It is possible to be immobilized by The Gallic War as it is such a relief to move on in a flash from second- or third-hand Greek rumours about the nature of north-west Europe mingled with the analysis of bone pits to sudden, brilliant Technicolor. Caesar is nothing if not self-aggrandizing, but he is also just very interested, as would his original audience have been. He talks about the region between the Rivers Waal and Meuse as 'the island of the Batavii', which accidentally preserves the sense of the Dutch river system as once being vastly more wide, unruly and isolating. He also talks about the ease with which enemies could flee into the hilly Ardennes or into 'the marshes' – now non-existent but once an almost Amazonian quagmire that spread through the many meanders of the Rhine and Meuse – or onto coastal islands protected by high tides. He discusses the Belgae and the Helvetii, talking about their exceptional bravery and making The Gallic Wars the founding document for two modern nationalisms as well as generating a lot of rather mediocre (if richly enjoyable) nineteenth-century town-hall frescoes of people with big moustaches and sandals. He builds the first bridge over the Rhine, probably near Koblenz. Above all, the book is an account of violence – of the superiority of Roman violence over Celtic violence and, when resistance was broken, of massacres and destruction.
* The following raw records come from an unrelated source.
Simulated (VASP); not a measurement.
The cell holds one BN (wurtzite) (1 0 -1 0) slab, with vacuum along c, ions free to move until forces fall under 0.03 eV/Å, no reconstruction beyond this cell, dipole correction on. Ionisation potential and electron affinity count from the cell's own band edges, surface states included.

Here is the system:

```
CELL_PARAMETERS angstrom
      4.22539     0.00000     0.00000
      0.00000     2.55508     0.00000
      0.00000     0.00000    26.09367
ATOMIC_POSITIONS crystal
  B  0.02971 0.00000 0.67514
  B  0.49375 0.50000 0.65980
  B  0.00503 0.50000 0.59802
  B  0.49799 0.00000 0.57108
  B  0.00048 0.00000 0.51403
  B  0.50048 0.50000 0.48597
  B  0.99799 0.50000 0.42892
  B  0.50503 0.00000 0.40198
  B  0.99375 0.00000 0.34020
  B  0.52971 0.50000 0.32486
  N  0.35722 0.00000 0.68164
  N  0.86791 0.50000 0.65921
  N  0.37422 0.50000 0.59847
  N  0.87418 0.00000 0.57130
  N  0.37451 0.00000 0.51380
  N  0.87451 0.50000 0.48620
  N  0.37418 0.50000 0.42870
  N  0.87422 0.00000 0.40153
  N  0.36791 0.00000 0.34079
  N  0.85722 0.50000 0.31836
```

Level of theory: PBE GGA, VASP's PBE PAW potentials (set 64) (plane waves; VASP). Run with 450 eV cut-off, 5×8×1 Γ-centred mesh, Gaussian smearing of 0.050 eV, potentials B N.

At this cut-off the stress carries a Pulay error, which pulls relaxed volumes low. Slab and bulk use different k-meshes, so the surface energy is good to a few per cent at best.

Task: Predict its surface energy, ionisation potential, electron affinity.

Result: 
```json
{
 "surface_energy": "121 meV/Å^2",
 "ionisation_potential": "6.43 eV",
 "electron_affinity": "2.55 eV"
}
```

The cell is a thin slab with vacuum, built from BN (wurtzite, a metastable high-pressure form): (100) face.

My own view of the Romans in Gaul (and of Julius Caesar) is entirely coloured by a lifelong love (happily shared with my sons) of Goscinny and Uderzo's Asterix books, set in the aftermath of Caesar's return to Rome from Gaul, so there is no aspect of real Roman culture which is not swamped for me by these books' vivid ridicule. In some moods (and I do not think I am alone in this) I am fairly convinced that Asterix the Legionary may be the funniest book ever written, although, in fairness, Asterix and Cleopatra can make an equally convincing claim. This adds an interest to visiting the in other ways drearily exhaustive collections of Roman stuff in the museums of places such as Metz, Cologne and Mainz, where anything from a legionary helmet to a toga-clad figure on a tombstone acts merely as a reminder of various hilarious episodes. The roots of the Asterix books are complex and deserve more study – they were a response to the Nazi invasion and occupation, a satire on the French army (in which Goscinny served), a response to Goscinny's being Jewish, an attack on Americanization, and so on. But they have also acted more broadly as a sort of wrecking-ball, smashing up through utter derision all traces of fascism, whether of the kind first invented by Mussolini or the variant embraced by Vichy, all of which took deeply seriously the imagined values, discipline, order and frowning gravity of the Roman Empire. The Asterix books made it no longer possible to see perfect rows of steel-helmeted troops with their square-jawed officers without them being merely a prelude to some farcical humiliation by the Gallic heroes. As Obelix says in, I think, every one of the books, 'These Romans are crazy.'

The warlord

With his entire cavalcade strongly smelling, as usual, of moustache wax, pricey toilet waters and Brasso, Kaiser Wilhelm II on 11 October 1900 inaugurated one of the funnest things ever to happen to the Taunus hills north of Frankfurt. In a flurry of bizarre hunting caps, badges, special cloaks and sashes he laid the foundation stone to mark the rebuilding of the Roman fort known as the Saalburg.

Kaiser Wilhelm had many failings, but his storybook attitude towards history has left us all in his debt. North-west Europe is dotted with fair-to-middling Roman leftovers but none have the atmosphere of the Saalburg. Tossing aside the usual academic fuss and havering, it was decided to rebuild from scratch the whole thing just as it used to be. This being 1900 one can imagine the complex flavour of the enterprise and the very non-Asterix sense of imperial destiny that would have hung in the air even more heavily than the eau de toilette. This was very much a personal project of the Kaiser's, egged on by a handful of toady archaeologists who should have known better. For instance, the Kaiser insisted on a Temple of Mithras being built, because Mithraism had a soldierly, band-of-brothers, initiation-rite, all-male flavour, although there was literally no evidence whatsoever for its existence at the Saalburg. The inside of the temple is a joy: it has the air of an old-fashioned nightclub long gone out of business, with the ceiling painted blue with stars and a gigantic painted carving of a half-clad youth killing a white bull.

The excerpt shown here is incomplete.